All right, she was kinda cute. Because I was young and naive and stupid, I must have given her my home address. Maybe I was horny. Anyway, the next night I find the cords in my mailbox with a note that simply said “thank you.” That was touching. How much did these cost altogether, something like a buck?
Anyway, enough about mystery-girl because this segues into an important point. So let me expound a bit more on this second issue. It is the very foundation of a civilized society. To say…if you go out of your way to help someone, but not that far out of your way, it doesn’t mean anything even if it means the world to them. We cannot survive with this mindset achieving dominance. We really can’t. Think about it. You’re still left standing, so when the time comes to recite the wonderful things you’ve done for people you might as well skip over this one, even though, to the beneficiary, your decision changed everything around for the better. It’s still a big nothing?

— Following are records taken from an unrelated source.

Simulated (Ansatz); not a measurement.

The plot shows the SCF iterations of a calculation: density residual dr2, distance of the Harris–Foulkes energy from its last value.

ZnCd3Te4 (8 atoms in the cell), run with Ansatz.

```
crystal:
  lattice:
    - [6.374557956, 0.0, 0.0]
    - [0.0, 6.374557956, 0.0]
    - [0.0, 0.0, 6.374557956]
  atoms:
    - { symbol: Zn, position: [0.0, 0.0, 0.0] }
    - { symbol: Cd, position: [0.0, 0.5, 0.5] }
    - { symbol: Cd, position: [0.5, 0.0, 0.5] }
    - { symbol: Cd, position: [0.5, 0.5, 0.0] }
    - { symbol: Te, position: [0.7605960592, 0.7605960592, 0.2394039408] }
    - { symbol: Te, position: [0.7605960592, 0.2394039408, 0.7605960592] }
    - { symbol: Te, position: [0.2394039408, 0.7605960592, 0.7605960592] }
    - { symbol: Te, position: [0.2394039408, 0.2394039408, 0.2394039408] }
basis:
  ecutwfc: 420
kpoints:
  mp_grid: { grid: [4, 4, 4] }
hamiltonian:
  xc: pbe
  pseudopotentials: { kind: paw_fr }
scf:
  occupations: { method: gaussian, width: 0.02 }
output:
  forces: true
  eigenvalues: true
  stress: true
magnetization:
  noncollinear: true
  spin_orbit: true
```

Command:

And it’s a nothing according to what? How important is this reciting of wonderful things you’ve done? Shouldn’t that more properly be between you and your maker? Don’t we want to live in a society where we just — do stuff, and keep our mouths shut about it? I haven’t said one word to anyone about bungee-girl for twenty-three years. That’s the way it should be, right? Open the door for the lady, lend your seat on the bus to the old guy, carry the pregnant woman’s bags up the stairs, donate anonymously.
If the sacrifice means everything and the effect of the gift means nothing, I’ll tell you where this puts us. It means: Helping people is not about helping people. Helping people, instead, is about bragging rights. That, and nothing else. Hey, look at me…I have no money, because I gave it all away…to…well, I dunno, and who cares about that. Maybe that bum will buy himself his first hot meal in over a week, or maybe he’ll blow it on hooch. Who cares? He’s got all my money. I’m broke and virtuous, that’s all that matters.
That, logically, would take us to a situation where nobody helps anybody else unless it can be established that a nice story can be told about it.
That’s a good definition of a savage right there. This is precisely what a civilized society should try not to become.
I think it’s just awful.
I’m not ready to say it’s 180 degrees off course; to say, James and Della did something completely meaningless. If you sacrifice everything, and through an innocent mistake come to find out you didn’t do anything meaningful, I think you still deserve props. There is love in that. But it isn’t the definition of love; if you run around looking for ways to give everything up, and then ultimately find such an opportunity, that by itself doesn’t make you a loving person. It makes you a bit of a twit.
But I suppose twits have a rough time dealing with the fact that some other people aren’t twits. This makes them angry and upset. That doesn’t mean they have to be in charge of defining what is & isn’t meaningful about gift-giving. Just means they’re nasty twits, that’s all.